This is one site you definitely do not want to miss! It is chick full of history, art, architecture, sites, scenes, vistas and anything else what smacks of culture. Generally, the more diverse and numerous a site is with waymarks, the more interesting and important the site tends to be. This site is full of an eclectic menagerie of waymarks. To sum it up, this is the largest municipal building in the country and the finest example of the Second Empire style.
From a previous waymark I created about City Hall:
CITY HALL, Broad and MarketSts., tallest building in Philadelphia and one of the largest municipal buildings in the world, occupies four-and-a-half-acre Penn Square, known as Center square until the Center House' of the city's first waterworks on the site was removed in 1829.

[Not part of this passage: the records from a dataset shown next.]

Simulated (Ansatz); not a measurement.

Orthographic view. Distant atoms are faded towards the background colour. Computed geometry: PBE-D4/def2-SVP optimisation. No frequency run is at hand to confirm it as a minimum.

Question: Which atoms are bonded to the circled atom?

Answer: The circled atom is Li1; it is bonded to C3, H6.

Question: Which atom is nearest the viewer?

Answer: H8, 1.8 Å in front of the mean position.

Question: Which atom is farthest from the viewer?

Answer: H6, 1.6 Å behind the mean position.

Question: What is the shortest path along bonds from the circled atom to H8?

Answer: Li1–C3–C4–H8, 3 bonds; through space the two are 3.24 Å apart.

The massive seven-story structure, designed by John J. McArthur, Jr. in the late French Renaissance style, encloses a landscaped courtyard at the intersection of the city's main north-south and east-west thoroughfares. It has four similar facades of white granite and marble, embellished with columns, pedimented windows and a variety of sculpture. Atop the tower (open 9-3:30 Mon.-Fri.; 9-12 Sat.), rising more than 500 feet above the street, is a 26-ton statue of William Penn modeled by Alexander Milne Calder and hoisted into place in 1894, 24 years after the construction of the building had started. A gigantic four-faced tower clock, its illuminated dials, visible for miles, was installed in 1899.
--- Pennsylvania: A Guide to the Keystone State, 1940; page 268
There are only five buildings in Philadelphia that are higher than Billy Penn's hat. The statue of William Penn (which is 37 feet (11 m) tall) which sits high atop the clock tower is probably the most well-known and recognized statue in Philadelphia. At one time law decree that no building be built higher than the Statue's Hat. There was a big stink when this law was challenged. Ultimately progress won and Billy looks up not to others.
Beneath William are other statues as well, attached to a cornice or some other thing holding them up. There are also statues scattered about the various courtyards at the bottom of the building. The clock can also be seen forever it seems, at least in Center City Philadelphia. There is also a tribute to Alexander Milne Calder, who constructed the William Penn statue.
From my pals at Wikipedia: The building was designed by Scottish-born architect John McArthur, Jr., in the Second Empire style, and was constructed from 1871 until 1901 at a cost of $24 million. Originally designed to be the world's tallest building, by the time it was completed it had already been surpassed by the Washington Monument and the Eiffel Tower, though it was indeed the world's tallest habitable building at the time of opening. It also was the first modern building (excluding the Eiffel Tower, see above) to hold the record for world's tallest and also was the first secular habitable building to hold this honor: all previous holders of the position of world's tallest were religious structures, whether European cathedrals or, for the previous 3,800 years, the Great Pyramid of Giza.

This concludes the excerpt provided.